Concurring Opinion
Achor, J.It is asserted that relator’s petition herein must be dismissed because of the failure of relator to file certified copies of the related proceedings in the trial court, as required by Rules 2-35 and 3-26 of this court. Those parts of the rules relied upon are as follows:
“If the relief sought relates to a proceeding in an inferior court certified copies of all pleadings, orders and entries pertaining to the subject matter should be set out in the petition or made exhibits thereto ...” Rule 2-35.
“If any exhibit shall be a matter of public record one certified copy thereof shall be filed with the original petition or return. ...” Rule 3-26.

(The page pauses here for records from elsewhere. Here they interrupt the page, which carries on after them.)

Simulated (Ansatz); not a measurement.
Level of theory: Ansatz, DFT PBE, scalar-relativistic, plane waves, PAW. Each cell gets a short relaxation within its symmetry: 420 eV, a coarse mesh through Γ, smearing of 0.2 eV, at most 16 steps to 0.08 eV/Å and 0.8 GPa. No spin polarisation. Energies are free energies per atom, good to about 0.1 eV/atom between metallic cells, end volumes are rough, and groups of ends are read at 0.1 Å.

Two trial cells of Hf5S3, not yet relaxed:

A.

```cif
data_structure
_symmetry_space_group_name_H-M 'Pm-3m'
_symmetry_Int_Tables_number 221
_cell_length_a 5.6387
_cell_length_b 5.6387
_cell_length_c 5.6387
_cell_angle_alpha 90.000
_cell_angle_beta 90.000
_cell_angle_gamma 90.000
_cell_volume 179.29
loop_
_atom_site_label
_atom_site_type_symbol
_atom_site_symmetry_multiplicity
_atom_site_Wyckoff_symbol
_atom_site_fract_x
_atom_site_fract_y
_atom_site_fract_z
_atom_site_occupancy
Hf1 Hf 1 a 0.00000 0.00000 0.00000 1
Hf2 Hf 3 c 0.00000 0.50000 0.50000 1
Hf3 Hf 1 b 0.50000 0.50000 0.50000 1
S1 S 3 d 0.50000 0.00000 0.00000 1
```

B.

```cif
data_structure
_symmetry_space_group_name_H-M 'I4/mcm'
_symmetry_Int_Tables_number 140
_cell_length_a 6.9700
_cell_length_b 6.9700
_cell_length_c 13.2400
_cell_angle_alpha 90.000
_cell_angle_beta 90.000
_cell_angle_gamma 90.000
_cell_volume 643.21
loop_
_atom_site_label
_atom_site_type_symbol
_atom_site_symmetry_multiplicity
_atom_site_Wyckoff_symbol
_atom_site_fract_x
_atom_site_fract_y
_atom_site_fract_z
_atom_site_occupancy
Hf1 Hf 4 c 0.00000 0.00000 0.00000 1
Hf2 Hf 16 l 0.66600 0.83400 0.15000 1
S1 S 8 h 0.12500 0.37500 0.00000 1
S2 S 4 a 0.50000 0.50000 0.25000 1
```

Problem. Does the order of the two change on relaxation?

*165However, the above quoted provisions of the rules are not controlling under circumstances here presented because this court must take judicial knowledge of the “pleadings, orders and entries” and “exhibits” in the trial court pertaining to the subject matter of the proceedings. These are sufficient to present this case on the merits.
This court previously had before it the case of State v. Jackson Circuit Court (1963), 244 Ind. 54, 188 N. E. 2d 530. In that case the respondent sought writ of prohibition. By his own allegation he stated that he had been restrained from acting as prosecuting attorney in a criminal case then pending in the Jackson Circuit Court entitled “State of Indiana v. Beatrice Oliver, No. 6656.” We take judicial notice of the records, the transcript of evidence, and our opinion in that case. It is provided by Acts 1947, ch. 189, §4, p. 625, being §9-3303, Burns’ 1956 Repl., as follows, in part:
“[T]he Supreme Court of the State of Indiana shall take judicial notice ... of its own records, any transcript of evidence on file with it or its clerk and its own opinions, concerning any proceeding had by the defendant in said Supreme Court concerning . . . any proceeding for a writ of prohibition.”
Also, see: 12 I. L. E. §8, p. 422. Proof need not be made of those matters of which the court takes judicial notice.
It is stated by Jackson, J. (my esteemed colleague) in his dissenting opinion, that to require prosecuting attorneys to be “licensed lawyers had added a qualification to the Constitution of Indiana which was not there when written nor has it been there in the past one hundred twelve (112) years.” I submit that this statement is not supported by either (1) the express *166language of the Constitution of Indiana, (2) the case law, or (3) sound public policy, as he also asserts. '
It is assumed that the term “licensed lawyers” means those persons who have been admitted to the practice of law in the courts of this state. Throughout the history of this state, only persons whose qualifications were approved by the court and whose names were formally entered in the records of the court have been permitted to engage in the practice of law. By this process a person becomes an “attorney.”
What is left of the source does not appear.